This repository covers the experiments for the paper Visual Sudoku Puzzle Classification: A Suite of Collective Neuro-Symbolic Tasks. These scripts were run and tested on Linux.
To run experiments, you first have to choose the data you would like to use.
- All data is available here.
- This repository contains pointers to specific data chunks.
- Sample datasets that only have one split: without overlap and with overlap.
Note that most of these scripts have configurable paths (check with --help),
but this README will use the defaults.
After you get the data, we now need to put it in the data directory.
Move your data (starting with the dimension::* dir(s)) into the data/raw directory.
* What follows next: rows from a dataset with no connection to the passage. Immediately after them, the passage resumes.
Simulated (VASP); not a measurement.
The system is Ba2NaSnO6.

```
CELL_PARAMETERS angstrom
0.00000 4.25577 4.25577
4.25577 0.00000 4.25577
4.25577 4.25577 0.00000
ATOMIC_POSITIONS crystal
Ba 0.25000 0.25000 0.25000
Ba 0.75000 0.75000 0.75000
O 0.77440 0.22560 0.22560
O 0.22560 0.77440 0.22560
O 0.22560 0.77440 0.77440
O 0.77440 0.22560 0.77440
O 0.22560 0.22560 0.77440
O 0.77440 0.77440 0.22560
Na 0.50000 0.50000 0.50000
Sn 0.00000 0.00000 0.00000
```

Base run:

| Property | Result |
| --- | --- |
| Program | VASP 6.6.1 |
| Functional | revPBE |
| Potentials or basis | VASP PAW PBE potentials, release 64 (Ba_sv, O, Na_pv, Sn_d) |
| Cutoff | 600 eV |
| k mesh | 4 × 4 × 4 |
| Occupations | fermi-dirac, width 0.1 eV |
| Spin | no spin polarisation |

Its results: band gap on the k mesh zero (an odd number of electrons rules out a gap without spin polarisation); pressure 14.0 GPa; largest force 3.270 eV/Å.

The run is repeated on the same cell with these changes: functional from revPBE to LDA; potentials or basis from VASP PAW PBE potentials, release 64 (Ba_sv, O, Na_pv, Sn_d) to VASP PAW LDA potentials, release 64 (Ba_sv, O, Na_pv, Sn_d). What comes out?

For example the sample dataset (with overlap) above will make a data directory like:
data
└── raw
└── dimension::4
└── datasets::mnist
└── strategy::simple
└── numTrain::00100
└── numTest::00100
└── numValid::00100
└── corruptChance::0.50
└── overlap::1.00
└── split::01
├── options.json
├── test_cell_labels.txt
├── test_puzzle_labels.txt
├── test_puzzle_notes.txt
├── test_puzzle_pixels.txt
├── train_cell_labels.txt
├── train_puzzle_labels.txt
├── train_puzzle_notes.txt
├── train_puzzle_pixels.txt
├── valid_cell_labels.txt
├── valid_puzzle_labels.txt
├── valid_puzzle_notes.txt
└── valid_puzzle_pixels.txt
Now, generate the PSL data from the raw data:
./scripts/convert-data.py
Your data directory should now include another directory named vspc where all the PSL data has been generated:
data
└── vspc
└── dimension::4
└── datasets::mnist
└── strategy::simple
└── numTrain::00100
└── numTest::00100
└── numValid::00100
└── corruptChance::0.50
└── overlap::1.00
└── split::01
├── digit_model_untrained.h5
├── digit_model_untrained_tf
│ ├── assets
│ ├── fingerprint.pb
│ ├── saved_model.pb
│ └── variables
│ ├── variables.data-00000-of-00001
│ └── variables.index
├── eval
│ ├── digit_features.txt
│ ├── digit_labels.txt
│ ├── digit_targets.txt
│ ├── digit_truth.txt
│ ├── label_id_map.txt
│ ├── positive_digit_features.txt
│ ├── positive_digit_targets.txt
│ ├── positive_digit_truth.txt
│ ├── positive_row_col_violation_targets.txt
│ ├── positive_violation_targets.txt
│ ├── positive_violation_truth.txt
│ ├── row_col_violation_targets.txt
│ ├── violation_targets.txt
│ └── violation_truth.txt
├── learn
│ ├── digit_features.txt
│ ├── digit_labels.txt
│ ├── digit_targets.txt
│ ├── digit_truth.txt
│ ├── first_positive_puzzle.txt
│ ├── label_id_map.txt
│ ├── positive_digit_features.txt
│ ├── positive_digit_pinned_truth.txt
│ ├── positive_digit_targets.txt
│ ├── positive_digit_truth.txt
│ ├── positive_row_col_violation_targets.txt
│ ├── positive_violation_targets.txt
│ ├── positive_violation_truth.txt
│ ├── row_col_violation_targets.txt
│ ├── violation_targets.txt
│ └── violation_truth.txt
└── options.json
Now you can run the baselines with:
./scripts/run-baselines.py
All results will be stored in the results directory.
(The results directory is checked if an experiment has already been run before running it again.)
To run NeuPSL, use:
./scripts/run-psl.sh
All results will be stored in the results directory.
All results are stored (by default) in the results directory.
You an use the parse-results script to pull out most the values you should need:
./scripts/parse-results.py